Caspian nations are raising the issue of environmental hazards from pipeline projects. But so far, the criticism has been aimed at heading off rival plans for competitive routes. RFE/RL correspondent Michael Lelyveld reports.
Boston, 11 June 2001 (RFE/RL) -- Environmental concerns are emerging as a political tool in the Caspian Sea region as shoreline nations cite ecological reasons for opposing rival projects.
Last week (7 June), the new U.S. representative for Caspian affairs, Steven Mann, denied Russian claims that pipelines across the Caspian would threaten the environment. Speaking at a conference in Baku, Mann said that any pipeline built by Western oil companies "would meet the highest standards of environmental security."
Mann added: "I can speak for U.S. firms in particular and Western firms in general, and say that they are extraordinarily sensitive to the ecological implications."
At present, there are no pipelines that cross the Caspian. A trans-Caspian gas project was shelved last year because of disputes between Azerbaijan and Turkmenistan. U.S. officials have said there are no current plans for a trans-Caspian oil line.
But an oil link from Kazakhstan to Azerbaijan has been seen as a possibility for exports through the U.S.-backed Baku-Ceyhan pipeline. Oil from Kazakhstan and Turkmenistan now reaches Baku by barge.

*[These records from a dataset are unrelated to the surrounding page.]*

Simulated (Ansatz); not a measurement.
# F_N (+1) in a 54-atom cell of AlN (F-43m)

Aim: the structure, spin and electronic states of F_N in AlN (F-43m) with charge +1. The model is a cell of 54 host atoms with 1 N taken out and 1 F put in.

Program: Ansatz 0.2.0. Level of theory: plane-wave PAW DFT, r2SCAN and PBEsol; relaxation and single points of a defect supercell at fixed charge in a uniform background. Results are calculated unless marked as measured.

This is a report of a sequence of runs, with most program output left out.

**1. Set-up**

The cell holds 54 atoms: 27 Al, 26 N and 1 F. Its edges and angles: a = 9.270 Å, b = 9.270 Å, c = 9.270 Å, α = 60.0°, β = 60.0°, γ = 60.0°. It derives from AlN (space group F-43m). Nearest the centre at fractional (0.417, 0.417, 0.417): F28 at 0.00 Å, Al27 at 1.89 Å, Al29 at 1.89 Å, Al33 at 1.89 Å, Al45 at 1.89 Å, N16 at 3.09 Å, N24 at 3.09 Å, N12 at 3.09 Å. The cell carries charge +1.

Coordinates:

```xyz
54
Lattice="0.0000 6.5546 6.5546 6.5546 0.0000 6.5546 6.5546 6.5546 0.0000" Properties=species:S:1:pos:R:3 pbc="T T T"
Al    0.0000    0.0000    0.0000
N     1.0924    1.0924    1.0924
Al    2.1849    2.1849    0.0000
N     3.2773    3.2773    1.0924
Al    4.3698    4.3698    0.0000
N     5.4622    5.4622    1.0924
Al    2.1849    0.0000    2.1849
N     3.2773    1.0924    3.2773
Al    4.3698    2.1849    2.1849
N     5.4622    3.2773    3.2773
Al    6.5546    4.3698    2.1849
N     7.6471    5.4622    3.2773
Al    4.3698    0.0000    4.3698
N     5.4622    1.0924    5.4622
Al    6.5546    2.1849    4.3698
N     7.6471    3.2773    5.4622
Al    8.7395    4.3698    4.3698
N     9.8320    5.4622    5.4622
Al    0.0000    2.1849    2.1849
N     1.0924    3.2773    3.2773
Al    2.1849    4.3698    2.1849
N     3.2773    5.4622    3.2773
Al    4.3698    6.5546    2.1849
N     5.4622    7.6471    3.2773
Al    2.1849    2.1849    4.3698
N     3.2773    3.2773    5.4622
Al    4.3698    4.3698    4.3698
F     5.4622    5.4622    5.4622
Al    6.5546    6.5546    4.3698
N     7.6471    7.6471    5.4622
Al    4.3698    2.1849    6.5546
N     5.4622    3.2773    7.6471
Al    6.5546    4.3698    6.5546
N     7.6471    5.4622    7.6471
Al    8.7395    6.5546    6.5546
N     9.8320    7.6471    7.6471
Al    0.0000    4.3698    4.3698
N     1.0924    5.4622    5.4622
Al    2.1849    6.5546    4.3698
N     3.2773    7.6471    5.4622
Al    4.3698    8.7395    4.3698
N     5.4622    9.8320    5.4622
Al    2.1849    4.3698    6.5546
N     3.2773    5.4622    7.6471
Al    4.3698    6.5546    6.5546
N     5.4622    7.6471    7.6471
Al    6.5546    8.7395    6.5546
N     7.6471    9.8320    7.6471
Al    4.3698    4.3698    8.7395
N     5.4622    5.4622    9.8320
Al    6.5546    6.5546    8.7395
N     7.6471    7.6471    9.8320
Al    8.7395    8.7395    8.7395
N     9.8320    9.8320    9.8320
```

Although trans-Caspian projects remain only possibilities, they have become favorite environmental targets for both Russia and Iran.
During a visit to Moscow three months ago, Iranian President Mohammad Khatami joined with Russian President Vladimir Putin in a public statement that said: "The parties openly declare their disagreement [with the idea of] laying any trans-Caspian oil and natural gas pipeline on the sea bed. That would be dangerous in the environmental sense in conditions of extreme geodesic activity."
Both Iran and Russia have brought environmental fears to the fore in support of their own export routes. Similarly, both have argued against the Baku-Ceyhan route on the grounds that it would not be "economic" or "commercially viable." By contrast, they both view pipeline routes across their own soil as sensible and ecologically sound.
But the wording of the joint Khatami-Putin statement in March backfired after Kazakhstan asked how it was expected to get oil piped from its offshore fields without laying pipelines on the seabed. The question prompted Russia's Caspian envoy, Viktor Kalyuzhny, to fly immediately to Astana to assure the Kazakhs that the statement did not really mean what it said.
Since then, Russia has been careful to criticize the environmental problems it associates with pipelines that go all the way across the Caspian, instead of only part of the way from a country's oil fields to its shoreline. There has been no explanation of what the environmental difference is.
Most recently, during a visit to Astana two weeks ago (30 May), Kalyuzhny argued against a Caspian oil route between Kazakhstan and Azerbaijan. Kalyuzhny said: "Before starting to realize a project on underwater trans-Caspian pipelines we need to first resolve the problem of ecological safety."
Kalyuzhny did not say what it would take for the problem to be resolved. He also did not explain why Russia's Blue Stream project to pipe gas across the Black Sea to Turkey should be any safer than a comparable Caspian line.
Recent Russian statements have taken a progressively softer tone on U.S.-backed pipelines that could serve the interests of allies like Kazakhstan.
In March, Kalyuzhny said Russia would not oppose any pipelines "if they are economically profitable." Then last month, Deputy Foreign Minister Ivan Ivanov was reported as saying that Russian firms were ready to take part in building the Baku-Ceyhan pipeline, although he continued to argue that "the line is not economic."
Russia now seems to be using the environmental issue in much the same way -- saying, in effect, if only it were safe, Moscow would not oppose it. That approach could leave options open in case Russian companies find a future use for trans-Caspian routes. Only Russia will decide when it finds a pipeline to be environmentally safe.
Unfortunately, an approach that combines ecology with strategy can only detract from the legitimate concerns about the Caspian environment. A century of oil development in the region has already left much of it in deplorable shape.
Declining fish populations, together with the lack of a binding international agreement among the five shoreline states, are important reasons for concerted action. Despite its concern, Russia has done little to curb its industrial waste in the Caspian. The bombing of Chechnya's oil fields in the most recent war has reportedly added to the polluted runoff.
A true test will come when the Caspian nations see their environment as a reason to regulate themselves -- instead of regulating others with competing pipeline projects.